FBM KLCI: 1,778.88 (2014 Year-end Target: 1,900 points)
RECAP OF OUR STATED VIEWS
In our Strategy note dated 8 January 2014,we offered the following views with regard to equity market direction this year, its downside range as well as potential event risks (which we deemed as not imminent) that may jeopardize our rather sanguine outlook:
“The FBM KLCI shall continue on its upward trajectory on favourable macro conditions. The FBM KLCI is expected to remain in the upper half of its secular upward trajectory during the next 12 months, supported by expectations of (i) gentler yet still robust domestic growth momentum, and (ii) brightening external economic conditions.
Potential downside would be limited to 1,750-1,700 points range. The largely favourable macro scenario shall limit the downside on the FBM KLCI to between 1,750-1,700 points range, beneath which resides the lower half of its secular trend channel. The lower half domain was last visited, albeit briefly, in 2H11 pursuant to the downgrade of US sovereign rating to AA+ by S&P as well as worsening sovereign debt situation in Europe.

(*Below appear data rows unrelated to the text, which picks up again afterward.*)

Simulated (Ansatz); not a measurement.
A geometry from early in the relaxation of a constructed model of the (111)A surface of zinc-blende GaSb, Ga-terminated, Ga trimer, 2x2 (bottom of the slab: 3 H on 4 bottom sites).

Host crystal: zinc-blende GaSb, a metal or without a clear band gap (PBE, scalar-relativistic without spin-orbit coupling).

…as major event risk is presently deemed as not imminent. Presently, we see no fundamental triggers for a revisit to the lower half of FBM KLCI secular trend channel. But then again, like in the past, the timing of the actual trigger can evade the scrutiny of the most seasoned market watchers. Furthermore, the list of the potential triggers can never be exhaustive, but some of the plausible suspects include (i) the breakdown of China’s shadow banking system (with attendant consequences on property prices and overall output growth), and (ii) massive currency (capital) flight particularly from countries suffering the twin (external and fiscal) deficits. However, at this juncture, we deem their probability of occurrence as low.”
REITERATE OUR STATED VIEWS
Events of last week not likely morph into major eventrisks.In spite of what had transpired during the past week, we opine that (i)the less than favourable China’s Flash Manufacturing PMI number does not signify that its economy is about to fall off the cliff (as our house view is that China would successfully avert an economic hard-landing this year), and (ii) the recent currency (capital) flight from countries suffering the twin (external and fiscal) deficits would not become out of control that it may result in a widespread contagion to other emerging market currencies.
Expect DJIA trend support to hold on favourable macro outlook. As for the DJIA, our trend analysis suggests a downside support at 15,000 points level with the market upward trend duly supported by US favourable macro trajectory.
Reiterate: Market lower bound remains at between 1,750-1,700 points range. We expect the FBM KLCI to remain in the upper half of its secular upward trajectory during the next 12 months (refer to Chart above). While we do not think the recent correction has played itself out just as yet, on the downside, we reiterate our view of the local benchmark support levels at between 1,750-1,700 points range.
Reiterate: Market upside may be capped by liquidity, earnings, monetary and valuation factors. While we do not expect a doomsday scenario to transpire this year, nor do we expect the FBM KLCI to repeat its rather stellar performance last year. We opine so on the premise that (i) the incessant albeit measured withdrawal of foreign liquidity (pursuant to the commencement of QE3 taper) to continue on in the months to come, (ii)relatively muted FBM KLCI earnings growth of circa 10% in 2014, (iii) expectation of a hike in the OPR, as well as (iv) Malaysia’s relatively weak albeit improving current account situation, may put a cap to the prevailing above-mean market valuation going forward.
NO CHANGE TO LIKELY PATH IN 2014
We reaffirm our FBM KLCI 2014 year-end target of 1,900 points. Hence, our rather modest FBM KLCI baseline 2014 year-end target of 1,900 points, with the upper and lower bounds at 1,980 points and 1,840 points respectively.